I had zero knowledge of J.D. Vance and hadn't read the book the film was based on, but I checked this out because Ron Howard is usually a proficient director of solidly entertaining flicks that graze over history and culture.
I got what I asked for - a satisfying family drama. However, judging by the reviews, it seems like the release date of the film couldn't have been more poorly timed.
In the run-up to Donald Trump’s 2016 victory, J.D. Vance published 'Hillbilly Elegy', a book exploring the Appalachian values of his Kentucky-based family. As the subtitle indicates - “A Memoir of a Family and Culture in Crisis” - Vance had set out to describe the roots and consequences of a breakdown. At a time when many observers were puzzling over why downtrodden working-class whites would have embraced a candidate whose conduct and origins seemed so alien to their professed values, it provided some easy answers.
The book became a sensation and that sensation in turn generated a deep, slow-burning backlash. There was no way Ron Howard’s project wasn’t going to be greeted with fusillades of rhetorical buckshot from one side or the other, particularly while everyone's emotions were still churning after Trump's loss to Biden during a catastrophic year for Americans.

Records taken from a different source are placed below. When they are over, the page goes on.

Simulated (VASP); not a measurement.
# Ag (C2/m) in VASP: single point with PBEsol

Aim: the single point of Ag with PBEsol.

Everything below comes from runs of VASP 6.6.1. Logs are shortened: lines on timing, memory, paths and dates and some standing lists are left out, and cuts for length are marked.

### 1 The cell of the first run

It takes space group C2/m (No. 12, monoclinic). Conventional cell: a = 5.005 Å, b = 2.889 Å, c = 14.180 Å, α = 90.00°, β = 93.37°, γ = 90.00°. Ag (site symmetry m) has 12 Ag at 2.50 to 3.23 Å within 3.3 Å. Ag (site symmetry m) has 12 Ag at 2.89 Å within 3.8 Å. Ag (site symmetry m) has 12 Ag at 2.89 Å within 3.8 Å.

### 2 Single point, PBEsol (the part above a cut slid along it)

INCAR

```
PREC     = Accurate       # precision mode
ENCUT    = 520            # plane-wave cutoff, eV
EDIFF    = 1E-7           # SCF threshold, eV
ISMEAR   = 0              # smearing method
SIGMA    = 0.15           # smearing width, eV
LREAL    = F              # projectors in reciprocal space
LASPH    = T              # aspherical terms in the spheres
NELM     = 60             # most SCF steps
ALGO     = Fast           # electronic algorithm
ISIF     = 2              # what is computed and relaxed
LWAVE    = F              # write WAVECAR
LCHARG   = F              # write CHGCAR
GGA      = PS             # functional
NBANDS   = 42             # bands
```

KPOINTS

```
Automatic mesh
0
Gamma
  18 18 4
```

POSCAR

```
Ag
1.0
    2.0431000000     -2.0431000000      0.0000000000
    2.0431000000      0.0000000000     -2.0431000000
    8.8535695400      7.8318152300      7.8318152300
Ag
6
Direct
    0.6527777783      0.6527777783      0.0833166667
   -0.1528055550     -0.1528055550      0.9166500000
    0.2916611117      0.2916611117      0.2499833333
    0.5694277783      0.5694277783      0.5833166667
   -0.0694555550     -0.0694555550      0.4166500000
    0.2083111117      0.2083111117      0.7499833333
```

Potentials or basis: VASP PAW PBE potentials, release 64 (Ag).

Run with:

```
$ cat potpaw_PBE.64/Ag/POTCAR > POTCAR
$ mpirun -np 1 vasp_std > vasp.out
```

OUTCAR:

Not a great film but not a disaster the critics made it out to be. This was clearly politics. I'm not a democratic or republican. I just call it like I see it.
Same here. I had no idea who JD Vance is or the book, but checked it out because of Amy Adams. It was a well acted film and a good family drama. I thought it was a bit anti-climatic, but overall really good performances and a quality movie. Not sure why it gets so much hate.